August 2005
  Arts
MICHAEL BARNETT 

PLAT DU JOUR - THE INTERNATIONAL LANGUAGE OF FOOD

Matthew Herbert's latest CD Plat du Jour is a musical take on the politics of pleasure.

Confused? Well, this a wacky, witty project which features 3,255 people biting into apples (as in the Batman TV show, they may have said "Crrrruunchhh"); Herbert driving a Chieftain tank over a re-creation of a meal Nigella Lawson cooked for Bush and Blair; a track which features the sound of a London sewer (I wonder how many hours it took down a manhole with an microphone to capture the right resonance); a collaboration with the chef of the moment Heston Blumenthal, whose signature dishes at the Fat Duck in Bray include snail ice cream; and believe it or not one track has 80,000 cheeping chicks!

The album was premiered in Paris and Istanbul, with the goal both in his live show and CD, that the music should both inform and entertain.

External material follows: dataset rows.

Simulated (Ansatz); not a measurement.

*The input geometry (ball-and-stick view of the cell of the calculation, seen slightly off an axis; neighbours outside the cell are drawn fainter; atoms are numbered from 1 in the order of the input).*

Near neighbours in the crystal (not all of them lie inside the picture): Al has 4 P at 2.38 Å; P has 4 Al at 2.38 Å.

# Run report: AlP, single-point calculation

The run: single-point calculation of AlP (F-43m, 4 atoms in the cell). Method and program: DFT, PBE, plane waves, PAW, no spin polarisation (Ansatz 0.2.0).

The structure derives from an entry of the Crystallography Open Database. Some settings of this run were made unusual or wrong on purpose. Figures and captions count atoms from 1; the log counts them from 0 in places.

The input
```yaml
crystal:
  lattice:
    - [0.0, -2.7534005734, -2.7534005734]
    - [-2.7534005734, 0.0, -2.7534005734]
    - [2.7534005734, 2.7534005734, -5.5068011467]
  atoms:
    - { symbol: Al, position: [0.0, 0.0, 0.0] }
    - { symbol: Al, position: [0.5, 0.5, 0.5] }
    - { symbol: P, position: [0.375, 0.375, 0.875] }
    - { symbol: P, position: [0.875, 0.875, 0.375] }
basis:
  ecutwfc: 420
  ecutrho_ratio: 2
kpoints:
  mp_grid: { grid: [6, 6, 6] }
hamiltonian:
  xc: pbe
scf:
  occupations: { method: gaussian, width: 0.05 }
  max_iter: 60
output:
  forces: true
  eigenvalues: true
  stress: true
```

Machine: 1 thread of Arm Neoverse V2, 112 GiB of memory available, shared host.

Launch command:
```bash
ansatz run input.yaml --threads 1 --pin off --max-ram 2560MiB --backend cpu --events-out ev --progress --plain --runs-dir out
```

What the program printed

Herbert is a musician/producer who works in the field of electronic music, and seems to have no boundaries. Making music from bottles and jars (no drum machines allowed) composed music for fashion shows.

He has released more than ten albums of self-written, produced and performed music recorded under aliases such as Doctor Rockit, Wishmount Vertigo and Transformer. He's also contributed to albums by Bjork and remixed REM, Serge Gainsbourg and Yoko Ono.

In a world where there is so much bland and unoriginal music, it is marvellous to have this musical maverick. I'll have a second helping please.

www.platdujour.co.uk (Gives details of research, plus many other surprising facts. A must to look up).

Plat du Jour is out on Accidental Records

www.magicandaccident.com

CITIZEN REPORTERS

The catastrophic bombs last month in London, seemed to be a turning point to how national disasters are covered by the media. We have witnessed the emergence of the amateur journalist, and the term "Citizen Reporter".

New media tools – G3 phones, email and weblogs - meant instant, potent, extraordinary images of the shocking scenes were recorded in grainy out-of-synch video-phone clips and still-pictures. Observant, media-savvy members of the public caught up in the terror whose first instinct was to capture these momentous images and send them around the globe, are the new Citizen Reporters who passed their material on to broadcasters around the globe (and the Metropolitan Police).

The first-hand coverage and information was shown on television even before the professional TV News crews had arrived on the scene to record the aftermath. This gave the digital rolling 24-hour news channels - BBC, ITN and Sky News - pictures within the first hour (some of which must have been to appalling to put on TV).

The pressure on BBC editors in particular in these post-Hutton times, is to get the breaking news out quickly and spot-on to a colossal audience, presenting all sorts of dilemmas while having to make snap decisions on the veracity of subsequent reports, sifting hearsay and unconfirmed information.

Specifically for the BBC, whose viewers normally tune in in times of major news stories (in fact the audience for the early evening News on BBC1 on 7/7 was nearly 7 million, double it's average). And this was the first major news story since the editorial guideline mantra "accuracy is more important than speed" was rolled out. And the ordinary London Citizen Reporter had a direct effect on its output!

The Citizen Reporter has brought about a transformation in this newsgathering media relationship. We saw this on Boxing Day with the tsunami, seeing wobbly images of the event taken by holidaymakers wishing to record the big wave for their friends back home on their video cameras, unaware of the extreme danger they were in.

But the 7/7 bomb strikes came completely out of the blue, no warning, the shocked passengers would have had consciously or instinctively, in those extreme conditions, searched pockets or ransacked bags in a panic for their 3G mobiles.

I feel this displays an exact awareness of the 24/7 news societies that we live in; a swap of speedy DIY information and the Citizen Reporter has formed a fully-fledged partnership with the media.

I look forward to future bulletins on happier events.